Barrow shipyard drawings and Millom Georgian clock feature in auction

3 August 2017 12:35PM

DRAWINGS of a Barrow-built Windermere steamer, a Coniston-based screenplay starring Anthony Hopkins and a centuries-old grandfather clock made in Millom feature in a South Cumbrian saleroom on Monday and Tuesday, August 7 and 8.

The sale by 1818 Auctioneers includes two original prints, stamped “Vickers Armstrong”, which show the electrics and motor of the Windermere Steamer, Teal.

They are expected to make between £150 and £200 despite their worn condition.

Valuer David Brookes, from 1818 Auctioneers, said: “The Teal was built by Vickers, transported in sections by rail and then reassembled at Lakeside.

“Records tell us she was launched on July 4 in 1936 and 20 years later Queen Elizabeth II and Prince Philip were passengers.

“In July 2013 the Queen was back on board for a second time.”

The sale also includes a late 18th century oak longcase grandfather clock by William Shephard of Millom, who was also a blacksmith and a farmer.

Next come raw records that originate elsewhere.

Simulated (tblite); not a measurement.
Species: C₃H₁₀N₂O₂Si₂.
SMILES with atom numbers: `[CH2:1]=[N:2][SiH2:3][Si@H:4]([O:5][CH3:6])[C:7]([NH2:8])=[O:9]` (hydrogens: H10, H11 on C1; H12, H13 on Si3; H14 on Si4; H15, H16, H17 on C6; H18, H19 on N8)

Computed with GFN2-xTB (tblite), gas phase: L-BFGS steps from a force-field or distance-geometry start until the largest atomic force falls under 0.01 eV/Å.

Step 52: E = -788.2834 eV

Records show that he and his wife had 10 children and that one became a clockmaker inheriting his father’s tools.

It is possible that father and son made the clock together.

Mr Brookes believes the clock never left the area and he expects it to make between £200 and £300.

The sale also has an original typewritten A4 screenplay for the 1988 film Across the Lake.

The film starred Anthony Hopkins as Donald Campbell on his ill-fated attempt for the water speed record on Coniston Water in 1967.

Mr Brookes says it was given to the vendor by the producer’s assistant while the crew were staying at Bank Ground Farm, Coniston, during filming.

The 98 page script has an estimate of £70 to £100.

Kurt Schwitters is one of the most influential artists of last century and is known for his collage and abstract works but also did some portraits during his time in the Lake District as tokens of friendship.

Three of them, of Ambleside people George (LOT 47), Christine (LOT 46) and Peter (LOT 45) Woodcock, are each expected to sell for £1,000 to £2,000 in an August 17 sale by Lyon and Turnbull, of Edinburgh.Schwitters, who lived from 1887 to 1948, was forced to flee Germany in 1937 after his work was classed as “forbidden art”.

He came to Britain, was interned during the Second World War and settled in Ambleside in 1945.

The picture of Peter Woodcock, then aged 11, was painted during school half-term in 1945 at the Rothay Hotel, Grasmere. His parent's portraits were painted at Blackpool in 1946. The sale on Wednesday and Thursday, August 9 and 10, by Penrith Farmers’ & Kidd at Skirsgill, Penrith, expects £400 to £600 for an oil painting called Coniston Lake by Clarence Henry Roe, who lived from £400 to £600. (LOT 67)

A sale on August 11 by Dee, Atkinson and Harrison at Driffield, East Yorkshire, has a (LOT 333) watercolour by Sidney Valentine Gardner, of Nottingham, who lived from 1869 to 1967.

It is called In Rayrigg Bay, Windermere, and has an estimate of £60 to £80.